5. Analysis and Discussion

Results reveal that alliances thrive under cooperative strategies that prioritize joint and reputation benefits. Visual analyses, including heatmaps and comparative charts, underscore the differential impact of cooperative versus non-cooperative behaviors on alliance longevity and success. The analysis identifies specific game types where cooperation yields Pareto-optimal outcomes, aligning with theoretical expectations of cooperative game models. These findings are contextualized within the broader literature on strategic alliances, confirming and extending existing theories on the benefits of cooperative strategies. Our discussion elaborates on how strategic decisions, influenced by perceived costs and benefits, shape the evolutionary paths of alliances, offering a refined framework for predicting alliance outcomes.

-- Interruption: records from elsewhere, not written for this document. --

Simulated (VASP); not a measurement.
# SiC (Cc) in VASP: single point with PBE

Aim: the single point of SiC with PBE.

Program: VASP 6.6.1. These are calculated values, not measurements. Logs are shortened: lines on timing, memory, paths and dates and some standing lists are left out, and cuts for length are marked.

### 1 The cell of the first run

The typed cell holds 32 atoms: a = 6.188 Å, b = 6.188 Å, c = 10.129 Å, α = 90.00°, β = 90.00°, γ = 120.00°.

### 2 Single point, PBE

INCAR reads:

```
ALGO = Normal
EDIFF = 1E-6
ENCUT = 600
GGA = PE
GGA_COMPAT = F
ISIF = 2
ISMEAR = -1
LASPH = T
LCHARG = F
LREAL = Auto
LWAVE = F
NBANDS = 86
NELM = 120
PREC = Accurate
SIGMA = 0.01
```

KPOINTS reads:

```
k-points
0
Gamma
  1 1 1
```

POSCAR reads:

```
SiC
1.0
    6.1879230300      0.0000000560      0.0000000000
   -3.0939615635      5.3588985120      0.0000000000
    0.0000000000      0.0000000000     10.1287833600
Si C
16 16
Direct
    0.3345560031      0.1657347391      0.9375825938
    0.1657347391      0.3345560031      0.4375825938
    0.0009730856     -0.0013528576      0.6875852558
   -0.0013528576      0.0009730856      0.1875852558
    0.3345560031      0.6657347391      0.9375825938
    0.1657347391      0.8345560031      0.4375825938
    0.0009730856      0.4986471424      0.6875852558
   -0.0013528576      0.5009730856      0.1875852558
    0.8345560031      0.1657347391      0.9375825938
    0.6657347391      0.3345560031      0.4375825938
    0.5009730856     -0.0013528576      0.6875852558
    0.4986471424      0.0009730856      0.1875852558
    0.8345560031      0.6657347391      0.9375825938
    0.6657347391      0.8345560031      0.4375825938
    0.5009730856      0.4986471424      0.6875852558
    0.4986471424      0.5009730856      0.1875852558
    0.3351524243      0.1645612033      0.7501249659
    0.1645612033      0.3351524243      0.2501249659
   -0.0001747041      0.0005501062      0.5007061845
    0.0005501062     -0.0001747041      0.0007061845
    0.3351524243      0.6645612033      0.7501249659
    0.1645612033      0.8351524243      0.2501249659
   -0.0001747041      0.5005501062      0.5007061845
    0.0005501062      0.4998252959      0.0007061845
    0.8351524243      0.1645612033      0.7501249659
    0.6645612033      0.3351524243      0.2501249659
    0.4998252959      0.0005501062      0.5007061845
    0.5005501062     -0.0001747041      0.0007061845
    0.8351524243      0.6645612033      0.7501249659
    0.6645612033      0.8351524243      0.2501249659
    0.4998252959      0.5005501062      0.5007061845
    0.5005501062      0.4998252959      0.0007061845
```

5.1. Strategic Alliances and Games New Classification

The classification of games into different types is based on the order of payoffs and is determined by the cost and benefit structure specific to each game.
i. 
Games 1
  • Game 1.1 is a fully cooperative scenario where “A” serves as both the Pareto optimal outcome and the Nash equilibrium. In this game, cooperation emerges as the most favorable strategy for all participants.
  • Games 1.2 and 1.3 also have “A” as the Pareto optimum, but each game type includes two Nash equilibria.
In both cases, although “A” is the best option for both players, another option, “D”, also functions as a Nash equilibrium. Players may hesitate to choose “A” because they fear that if they cooperate (play Dove), the other player might defect (play Hawk), resulting in “B”, the sucker’s payoff. This uncertainty creates a temptation for both players to play Hawk.
To overcome this issue and successfully choose “A” in 1.2 and 1.3 games, communication between players is necessary. In these games, shared benefits and reputation, along with the difference between the payoff’s “A” and “D” play a crucial role in maintaining cooperation.
ii. 
Games 2
Game 2 mirrors the structure of the prisoner’s dilemma. In this game, “C” represents the Pareto optimal outcome, whereas “D” functions as the Nash equilibrium in a single-round interaction. However, with repeated interactions, the Nash equilibrium gradually moves toward “A” (Table 3).
In this type of game, the relationship between “b” and “c” is key, with a small “b” and a large “c” being characteristic of the game dynamics.
iii. 
Games 3
Games 3 correspond to the Chicken game. Similar to games 2, “C” represents the Pareto optimal outcome; however, in this case, “D” is negative. This scenario gives rise to multiple Nash equilibria, including (0, 1), (1, 0), and a mixed-strategy equilibrium. In the mixed strategy, each player chooses to play hawk with a probability determined by the balance between the reward for winning and the cost of the conflict (Table 4).
iv. 
Games 4
Games 4 represent a new category introduced in this game classification framework, where “C” continues to act as the Pareto optimal outcome.
  • Game 4.1 represents the classic "hawk-dove" scenario. The inclusion of a negative payoff, D, leads to the existence of multiple equilibria, akin to the strategic dynamics observed in the Chicken game. In this context, each player chooses the hawk strategy with a probability influenced by the payoff structure, striking a balance between the potential rewards of victory and the associated costs of conflict.
  • Game 4.2, in contrast, feature a positive “D” making them resemble the “Battle of the Sexes” game. In these games, each player prefers to participate in an activity they like with their partner, such as Player 1 going to a football game (play 0, 1) or Player 2 attending a theater performance (play 1, 0). However, if neither option is possible, they would each prefer to go alone to their favorite activity (play 0, 0) (Table 5).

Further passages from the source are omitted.